The new standard format for Hearthstone has really changed the way people play the game. Face Hunter used to be the gold standard for aggro, and if you couldn't live through their brutal onslaught your deck was pretty much doomed on the ladder. Now, Face Hunter is almost nonexistent, in fact Hunter as a whole is nearly unseen in competitive play. I like this new way of playing, and not because there are no aggro decks - they exist - but because the aggro decks generally focus a lot more on building a board fast and interacting with the opponent instead of just loading up on 1 drops and burn. If you wrest the board away from them, you probably win.
I have been playing N'Zoth paladin personally and I am enjoying it greatly. It feels decadent to play a deck with three 8 cost minions, a 10 cost minion, and a couple spells you often spend 10 mana on. The deck plans to play really slowly and have super high value plays and I love it. This kind of outrageously slow plan would have been totally unworkable not so long ago and I feel like I nailed that much about my prediction about the effects of the latest content patch - games really are being regularly decided by whose gigantic 10 drop comes down to end the game.
Funny thing I have seen about how decks are described though - they are usually categorized into aggro, control, or midrange. I don't really think midrange describes them properly though, because I feel like they aren't actually trying to win in the medium term. All they are doing is trying to use all the best cards. Control decks have a plan, which is to last a long time and set up a situation where their victory is inevitable. Aggro decks try to seize the board and end the opponent before they can lose their early momentum. Midrange decks, on the other hand, are mostly just a pile of the best possible cards that hope to win based on quality.
That quality isn't a measure of raw card power. If you just want the most powerful cards you play nothing but things that cost 8 or more, and you lose. It is about efficiency, about selecting everything that a class has that is super effective for its cost and then hoping that those cards carry you to victory.
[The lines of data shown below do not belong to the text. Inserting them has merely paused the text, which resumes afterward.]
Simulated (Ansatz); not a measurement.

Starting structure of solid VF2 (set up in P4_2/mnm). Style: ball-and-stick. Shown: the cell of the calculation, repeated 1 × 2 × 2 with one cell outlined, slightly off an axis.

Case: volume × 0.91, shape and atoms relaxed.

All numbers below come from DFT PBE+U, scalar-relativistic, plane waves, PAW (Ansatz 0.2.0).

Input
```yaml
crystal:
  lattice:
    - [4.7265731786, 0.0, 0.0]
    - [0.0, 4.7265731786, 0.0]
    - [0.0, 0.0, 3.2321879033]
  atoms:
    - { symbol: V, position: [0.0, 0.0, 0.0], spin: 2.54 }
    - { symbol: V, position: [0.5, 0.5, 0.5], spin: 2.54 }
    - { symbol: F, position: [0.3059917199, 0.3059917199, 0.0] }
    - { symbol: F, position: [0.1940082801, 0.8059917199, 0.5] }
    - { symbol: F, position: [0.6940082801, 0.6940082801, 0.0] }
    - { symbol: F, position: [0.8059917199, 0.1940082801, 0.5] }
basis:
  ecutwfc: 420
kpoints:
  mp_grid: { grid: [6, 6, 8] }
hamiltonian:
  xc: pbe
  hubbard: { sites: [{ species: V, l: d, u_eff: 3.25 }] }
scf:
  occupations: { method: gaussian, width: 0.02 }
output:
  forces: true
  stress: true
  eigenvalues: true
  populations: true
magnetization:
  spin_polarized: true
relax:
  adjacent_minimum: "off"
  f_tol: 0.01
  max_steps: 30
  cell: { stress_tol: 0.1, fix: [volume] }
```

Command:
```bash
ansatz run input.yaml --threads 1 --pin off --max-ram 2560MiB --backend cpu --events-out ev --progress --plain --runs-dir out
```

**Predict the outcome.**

I think it is useful to think about decks this way because you can recognize when your deck has a particular plan and should use cards to forward that plan, and when your deck is just trying to have awesome cards and coast on them. For example, Leeroy Jenkins is a card that you use when your plan is to do 30 damage before giving up the game completely. On the other hand Excavated Evil is a card that you use when your plan is to just keep the board totally clean until you drop some gigantic monster to win the game. Midrange decks don't use those sorts of cards generally speaking because they don't have such a concrete plan.
In my mind a better descriptor than Midrange would be Goodcard. That is all those decks really are: A collection of the most efficient cards a class has. That isn't a criticism - nothing wrong with putting a bunch of good cards in a deck and just reacting to the situation instead of pushing your plan. I do think it is a more useful way to talk about them though, because it makes it clear that there is a division between decks with a plan and decks without a plan.